Under their guidance we met hedgehogs and rabbits and guinea pigs, big friendly dogs, potbelly pigs, chickens, a rooster, and a goose that Victoria tamed herself. He lets her hoist him up and hold him like a baby, though I wouldn't try petting him without her nearby to keep him in temper!


Then we passed out mercifully early and got up with the sun to return to the great plains. Bazine to Scott City is just, quite literally, a straight line. Ya get on 96 and you bike for 67 miles. These are desert days. We start them out wearing lots of layers — long pants and double socks and jackets. Sara (who's prone to cold feet) even wrapped the toes of her cycling shoes with electrical tape to close off the vents against the wind. But then, by noon or earlier, we've stripped all the way down. The diurnal shift is mighty. You can start the day at 39 degrees and end it at 91. All while the vast emptiness rolls on all around you.

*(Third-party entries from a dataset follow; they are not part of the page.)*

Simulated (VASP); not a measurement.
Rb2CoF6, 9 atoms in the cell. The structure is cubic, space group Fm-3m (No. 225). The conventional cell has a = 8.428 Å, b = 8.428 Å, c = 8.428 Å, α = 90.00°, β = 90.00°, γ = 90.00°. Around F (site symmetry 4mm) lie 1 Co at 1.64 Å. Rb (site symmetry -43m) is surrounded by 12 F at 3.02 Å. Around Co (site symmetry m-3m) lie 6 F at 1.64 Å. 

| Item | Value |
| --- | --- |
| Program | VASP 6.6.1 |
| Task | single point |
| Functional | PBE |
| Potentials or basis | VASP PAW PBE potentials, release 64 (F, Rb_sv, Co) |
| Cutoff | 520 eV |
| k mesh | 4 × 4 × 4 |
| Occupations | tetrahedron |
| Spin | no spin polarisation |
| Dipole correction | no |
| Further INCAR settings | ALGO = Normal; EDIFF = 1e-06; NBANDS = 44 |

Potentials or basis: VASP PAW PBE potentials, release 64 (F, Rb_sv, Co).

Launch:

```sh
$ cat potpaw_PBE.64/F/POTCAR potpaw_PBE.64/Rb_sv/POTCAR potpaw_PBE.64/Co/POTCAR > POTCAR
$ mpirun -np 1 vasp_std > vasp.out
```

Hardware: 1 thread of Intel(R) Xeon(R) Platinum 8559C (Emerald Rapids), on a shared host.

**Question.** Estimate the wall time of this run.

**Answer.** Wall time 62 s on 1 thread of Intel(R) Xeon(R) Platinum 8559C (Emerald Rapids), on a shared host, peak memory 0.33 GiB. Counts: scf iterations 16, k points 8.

Google Photos turned Sara into a flipbook!

67 isn't an insane number of miles, but the wind remains our constant enemy and it was slow going. Sara has decided (and yes, she knows she might eat her words once we're back in hill country) that, given the choice, she'd take hills over headwind. At least with hills you can stop and rest and decide when to keep going. Wind is just there. Constantly. Battering you. Whether you're pushing into it or trying to catch a break.


We arrived in Scott City around 6 and checked into our motel. Unfortunately, there was no beer to be had at the local gas station (Sundays! Boo!), so we walked a mile to a Mexican restaurant and drank too-big margaritas. There were a lot of folks there in full-on cowboy hats. There was also a just-married couple — he looked like Garth Brooks and she was in the whole big-fluffy-white-dress. We wanted to buy them a drink but then noticed they weren't drinking, so instead we put $20 towards their tab. "You must be from Colorado," said the owner as we paid — he was referring to the fact that we were wearing masks. People in Kansas do not wear masks. It's unsettling.


Tomorrow, we head even further into the wastes. Though our legs might hate us for it, we're looking forward to mountains again. For now, we ride the great grass sea.


More soon, friends.

Day 44: Great Bend to Bazine, KS, 51.9 miles, 875 feet of elevation, lots of cool kids, 1 (semi-) tame goose.


Day 45: Bazine to Scott City, KS, 67.3 miles, 1475 feet of climbing, numerous edge-of-the-world vistas, appropriate amounts of tequila.